Shoreham-Wading River Superintendent Steven Cohen has pitched a nearly $72 million school budget for the 2016-17 school year, representing a 4.75 percent increase in the tax levy.
But that budget will still remain under the district’s allowable tax levy limit, Dr. Cohen said. That’s because the majority of the tax levy increase relates to the district’s construction bond approved by voters last year as well as other improvement projects around the district.
Of the $3.4 million total increase to the budget, more than $2.3 million is tied up in those projects, Dr. Cohen said.
“This is the heart of the budget,” he said. Those projects are exceptions to the state tax levy cap law, affording the district up to a 5.24 percent increase, the highest permitted levy on Long Island. Dr. Cohen said the district would instead stay under the cap.
That cap is a markedly different one than other districts across Long Island, including nearby Riverhead, where the tax levy increase was set at about .6 percent.
The two biggest chunks of the capital improvements are payments related to the school bond, totaling $852,500, and a related electric plan payment of more than $716,000. Another $758,000 was split between capital improvement projects for new toilets at the high school and upgrades to several district sports fields, as well as purchases for the Wading River Elementary School cafeteria and its free and reduced lunch meal programs.
Excluding the building projects and bond payments, the current budget would represent a 1.56 percent increase in expenditures.
The district will still pull about $4.8 million from its general fund reserves, but will get a boost in both state aid and other local revenues, Dr. Cohen said.
Nothing in the district’s curriculum will be cut, though the elementary schools will lose about three full-time staff to match declining enrollment; Dr. Cohen said class sizes wouldn’t be affected by the change. The district will also pay more to support new initiatives like the recently added AP Capstone program. English classes at the high school will also decrease in size “in an effort to improve writing,” Dr. Cohen added, and the district is required by the state to offer more English as a New Language services for students.
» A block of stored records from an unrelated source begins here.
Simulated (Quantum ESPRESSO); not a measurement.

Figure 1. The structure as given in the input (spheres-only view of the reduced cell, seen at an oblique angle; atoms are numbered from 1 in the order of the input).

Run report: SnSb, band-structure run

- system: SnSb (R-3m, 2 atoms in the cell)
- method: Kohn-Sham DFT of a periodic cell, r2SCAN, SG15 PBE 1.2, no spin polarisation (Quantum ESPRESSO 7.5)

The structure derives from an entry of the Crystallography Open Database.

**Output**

The largest portion of the budget remains teacher salaries and benefits, which will rise due to contractual obligations by about 2.61 and .47 percent, respectively. Together, they count for more than 70 percent of the total budget.
The benefits increase is driven by an estimated 15 percent jump in health care premiums, Dr. Cohen said. But those costs are being offset by drops in the district’s contributions to its employees retirement. Dr. Cohen said a surging stock market has made it less necessary for districts to pitch in.
The board will conclude Dr. Cohen’s presentation on the remainder of the budget at its next meeting on March 22.
Photo Caption: Shoreham-Wading River superintendent Steven Cohen speaks at Tuesday night’s meeting. (Credit: Paul Squire)
Correction: The original version of this story incorrectly conflated the district’s total expenditures increase as the proposed tax levy increase. The correct tax levy increase is 4.75 percent, not 4.96 percent.